I have the best family in the world. I have a wife who loves me unconditionally. But she hates my job. Funny, so do I. I hate being constantly on the go. I hate cutting corners to save time. I hate not sleeping. I hate meetings that have no resolution. I hate working eleven to twelve hours a day, every day. I hate being tired. I hate being short-tempered. And I hate being too busy administrating that I can’t do what I love best, to write or produce.
With consolidation, budget cuts, lower ratings and more, agency business goes down, meaning fewer dubs. Direct business goes up meaning the creation of new spots and campaigns. However, the staff stays the same or decreases, meaning the workload increases geometrically. No matter how you add it up, it’s a formula for madness and bitterness. After nearly six months, I had reached a point where it had gotten so exasperating, that I went to lunch with my wife and almost didn’t come back. The only reason I did go back was because of her wise counsel. She reminded me that I carried the health insurance for the family. She’s smart like that.

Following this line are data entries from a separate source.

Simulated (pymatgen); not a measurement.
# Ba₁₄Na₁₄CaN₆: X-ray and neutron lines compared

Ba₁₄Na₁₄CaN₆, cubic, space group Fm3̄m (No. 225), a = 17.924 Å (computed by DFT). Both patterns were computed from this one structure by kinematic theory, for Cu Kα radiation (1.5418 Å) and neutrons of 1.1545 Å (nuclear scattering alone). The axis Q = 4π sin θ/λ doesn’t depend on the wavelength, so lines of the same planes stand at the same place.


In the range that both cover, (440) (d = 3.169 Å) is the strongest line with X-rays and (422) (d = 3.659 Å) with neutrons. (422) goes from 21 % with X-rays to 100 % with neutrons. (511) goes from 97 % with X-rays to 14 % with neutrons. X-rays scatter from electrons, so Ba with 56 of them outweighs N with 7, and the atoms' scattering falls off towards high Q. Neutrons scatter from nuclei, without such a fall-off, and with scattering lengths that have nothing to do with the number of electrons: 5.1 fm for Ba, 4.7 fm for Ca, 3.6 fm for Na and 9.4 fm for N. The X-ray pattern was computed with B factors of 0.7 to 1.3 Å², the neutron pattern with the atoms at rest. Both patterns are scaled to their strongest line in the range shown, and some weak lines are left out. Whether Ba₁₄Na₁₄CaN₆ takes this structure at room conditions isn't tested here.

Also, through the course of time as Production Director of an eight-station group, my emotions have caused some hard feelings with other members of the staff. With some folks, I think it’s safe to say that I’m not at the top of their Christmas card list. I’ve even had a meeting or two with the Ops Manager about it. But on one particular Friday morning, he asked me to come to his office. I figured this was it. I closed the door behind me and he began with, “Ed, you’re a talented guy but…” I steeled myself for the inevitable. However, the inevitable didn’t come. What he said was, “…I’d like you to step down as Production Director.”
Not resignation. Not termination. Demotion. It was a third option I hadn’t even considered, and it brought about a host of completely different emotions for which I was unprepared. With termination, there would be a clean break. It would hurt for a while, and I could always blame the company that fired me for being at fault. With resignation, there would also be a clean break, it would hurt a little less, and I could still blame the company for being at fault. I mean, come on; what’s a little rationalization between friends?
But a demotion? Wow! No rationalizations. No justifications. I was forced to step back and honestly take a close hard look at my performance, not to mention an article I wrote for this very magazine two years ago (“Very Good, Sir” September 2000). “Pride goeth before the fall.” That’s what I wrote then, and it would seem I’m still having big trouble. Damn! I hate it when my own words come and bite me in the ass. I have managed three production departments for three different radio groups, and I have had discontent at all three. Much as I would like, I can’t possibly blame all three.
So there’s something else at play here which I thought I had brought under control. But like the alcoholic, who experiments with controlled drinking, I was slowly losing control. I reveled in telling people that I’m the Production DIRECTOR for radio group A, B, or C. I delighted in being IN CHARGE. Pride, prestige, and prominence; they’re like drugs and I was addicted. And like a drug, it was slowly killing me with anger, worry, frustration, and depression. But no matter how hard I wanted it to stop, it never dawned on me that maybe, just maybe; I’m not cut out for management.
Now here is where my Ops Manager demonstrated the difference between his management style and the Attila the Hun style of administration I employed. He said, “I want this to be a positive thing because I don’t want to lose you. I want this to be good for you as well as the company.” It was not unlike an intervention. But instead of sending me to a treatment center, he compelled me to take inventory of my experience and shine the light of undeniable truth on the reality that I really am not cut out for management.
But if I’m not cut out for management, what am I cut out for? What I do best, baby? I write and I produce. Damn! I no longer have to assign dubs to people who bitch about how much production they have to do. I no longer have to yell at AEs. I no longer have to work ungodly hours. I no longer have to attend meetings to solve problems with solutions that will never be implemented.
A few weeks later, I went to my Ops Manager and I thanked him. I thanked him for seeing something, which I should have seen, and taking steps to save me from myself. Because of him I can now attend meetings with clients to develop successful radio marketing campaigns. I can now use the time necessary to create a killer commercial. And that’s all. He was right. It’s a good thing for the company and me. But best of all, I got to see my young son smile broadly; raise his arms, and say, “Dada!” and it wasn’t on videotape.